California prisons fail to help abuse victims and the mentally ill rehabilitate behind bars — and refuse to grant them parole so they can turn their lives around with loved ones on the outside.



Michael Flemming fears he will be forgotten. During a phone interview last month from San Quentin State Prison, he said one of the hardest parts of serving an indefinite prison sentence is coming to terms with the reality that he might not live to experience freedom again. "When you are in prison as long as I am, being remembered for something good in my life becomes very important," said the soft-spoken, 53-year-old inmate, his voice shaking. "I have an intense fear of dying while still in prison."
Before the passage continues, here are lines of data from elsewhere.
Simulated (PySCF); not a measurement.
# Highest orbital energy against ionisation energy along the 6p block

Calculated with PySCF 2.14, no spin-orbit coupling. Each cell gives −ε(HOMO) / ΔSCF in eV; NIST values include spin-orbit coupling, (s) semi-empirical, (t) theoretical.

Not long after of our conversation began, Flemming admitted he had anxiety about talking to me. "Right now, I'm incredibly nervous," he said. He told me he was learning how to speak up for himself more and had recently become a lot better at talking about dark memories or sharing his feelings in various prison support groups. "I speak in front of large crowds," he said. "I'm practicing and getting more confident."

Flemming knows that if he can't talk openly about himself and articulate what happened to him when he was young, he could end up dying behind bars. That's because in order to make it out of prison, he will have to survive an hours-long interrogation that seems designed to break him down.

Flemming has spent 32 years behind bars for killing a police officer in a drunken-driving crash on October 19, 1983 in Mojave, a small town in Kern County, two hours north of Los Angeles. According to his records, Flemming, then 21 years old and a severe alcoholic, robbed a supermarket while armed and extremely intoxicated. As he fled the scene in a stolen truck, he crashed head-on into an officer responding to the robbery. Kern County Sheriff's Office Deputy Michael Bentley, 33, did not survive.

Prosecutors subsequently charged Flemming with first-degree murder and a judge sentenced him to 25 years to life — meaning a life sentence with the possibility of parole. He officially became eligible for parole in 1999 (prisoners with good behavior generally become eligible for early release), but he has not been able to convince the California Board of Parole Hearings that he is ready to come home. The parole board is made up of commissioners who are appointed by the governor; most have extensive backgrounds in law enforcement. In order to receive a parole grant, Flemming has to demonstrate that he is no longer a danger to society, is genuinely remorseful, and has a deep understanding of why he committed the offense.

But every time he tries to explain how he ended up crashing his car so many years ago, his answers never come close to satisfying the commissioners or the Kern County District Attorney's Office, which has vigorously argued for his continued incarceration. He told me that he became particularly incapable of addressing the parole board when, early into his hearing on September 3, 2014, Commissioner Marisela Montes confronted him about one of the worst traumas of his life.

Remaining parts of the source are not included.